Thus ends much human suffering. Severity without Mercy is Cruelty, and the Root of Tyranny is found therein.
The issue is not whether or not he should suffer a penalty. The issues are fairness and appropriation of blame.
First Gary allegedly caused $700,000 worth of damage. Whether or not those numbers are completely made up, his punishment should be appropriate to that damage. Let's look at the damage done to the economy by bankers. $7,000,000,000,000 if I remember correctly. So Gary's MAXIMUM punishment should be one ten-thousandth of the punishment meted out to the bankers.
If those numbers aren't completely made up then let's see a breakdown. How much of that bill was for the sysadmin to secure the system? That should obviously be deducted, as the sysadmin should have done that anyway. What exactly was damaged? Was some backed up data damaged? How does it cost over half a million dollars to recover stuff from backup? Was some non-backed up data damaged? Why would it be Gary's fault that data was not backed up? Why would it be Gary's fault that the data was not at least read-only for non-authenticated users? Did he cause some hardware damage? How would that be possible?

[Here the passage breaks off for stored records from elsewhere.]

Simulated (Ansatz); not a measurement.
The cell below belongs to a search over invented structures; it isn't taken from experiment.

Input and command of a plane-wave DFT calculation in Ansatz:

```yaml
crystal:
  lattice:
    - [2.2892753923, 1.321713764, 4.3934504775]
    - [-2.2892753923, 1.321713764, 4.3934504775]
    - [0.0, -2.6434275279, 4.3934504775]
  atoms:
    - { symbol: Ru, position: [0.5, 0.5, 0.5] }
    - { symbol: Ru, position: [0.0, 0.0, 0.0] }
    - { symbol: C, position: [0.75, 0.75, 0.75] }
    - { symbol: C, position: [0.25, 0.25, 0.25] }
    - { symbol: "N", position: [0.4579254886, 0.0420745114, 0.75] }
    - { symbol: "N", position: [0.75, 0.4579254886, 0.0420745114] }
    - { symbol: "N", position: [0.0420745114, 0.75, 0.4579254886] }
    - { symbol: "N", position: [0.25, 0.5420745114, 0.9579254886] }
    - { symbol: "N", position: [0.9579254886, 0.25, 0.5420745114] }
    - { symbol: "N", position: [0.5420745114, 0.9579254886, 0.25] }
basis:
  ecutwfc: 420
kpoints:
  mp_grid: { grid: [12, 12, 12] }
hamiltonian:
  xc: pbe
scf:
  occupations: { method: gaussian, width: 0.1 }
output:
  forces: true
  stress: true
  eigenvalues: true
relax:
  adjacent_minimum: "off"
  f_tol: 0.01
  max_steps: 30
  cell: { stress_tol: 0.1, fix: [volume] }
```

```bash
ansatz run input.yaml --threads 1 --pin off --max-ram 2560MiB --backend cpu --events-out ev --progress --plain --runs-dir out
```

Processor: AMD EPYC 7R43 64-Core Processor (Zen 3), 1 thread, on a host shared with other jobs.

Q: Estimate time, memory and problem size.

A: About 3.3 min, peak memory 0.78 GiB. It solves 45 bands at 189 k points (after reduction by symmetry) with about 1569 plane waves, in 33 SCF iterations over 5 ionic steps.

Secondly Gary wandered in to an unprotected system. The password was either non-existent or dead simple to guess. The sysadmin should be held responsible for not securing a system containing supposedly top secret info and that could suffer damage worth $700,000. But where is the news on the sysadmins of that system being punished? And why was that computer attached to the internet in the first place? There are two parties responsible for a hacker entering an unprotected system, just as any homeowner who left a door wide open and complained about getting burgled would expect the insurance company to be less than sympathetic. Plus this happened AFTER 11/9, remember, when the US was allegedly on high alert. So was this a honeypot system?
Thirdly the US wants to "make an example" of him, and punish him yet more for "not co-operating". Gary's perfectly valid fear is that if extradited to the US and put on trial there, he will be subjected to a mock trial and thrown away basically for life, and stuck in a jail thousands of miles from his loved ones. That is an inhuman result that the US have not ruled out. We know the US already has a number of inhuman and possibly illegal measures: the death penalty, and Guantanamo Bay. Gary might not get either of those, but he will be subjected to the whims of an unnecessarily harsh regime.
And as has already been mentioned the extradition treaty with the US is very one sided. They just have to ask. We have to prove our case in one of their courts of law. So the treaty must be renegotiated. And in general we have to stop being the US's lapdog; we are a sovereign state in our own right and until not long ago far more powerful than the US, things have changed, but as a British Citizen I hate the way our government gets ordered around by the US and just takes it all.
Nobody says Gary should not face trial. Let the US prosecutors come to a British court and make their case, including explaining why Gary gets all the flak and the sysadmin gets none, and have a UK judge decide Gary's fate based on the sysadmin's failure. The internet changes stuff but it doesn't change everything: this is a British citizen committing an offence while on British soil. If you want a comparison, what if you were to make a mucky phone call to a Yank? Would you be prosecuted for that here or in the US? Here, of course.
Is this the best the US can do? The poster boy for cybercriminality worldwide is a ginger Brit with Asperger's, who by his own admission, was drunk and stoned at the time, and only got in because some genius set up admin accounts without passwords?
next thing they'll be charging the water cycle with stealing from the oceans.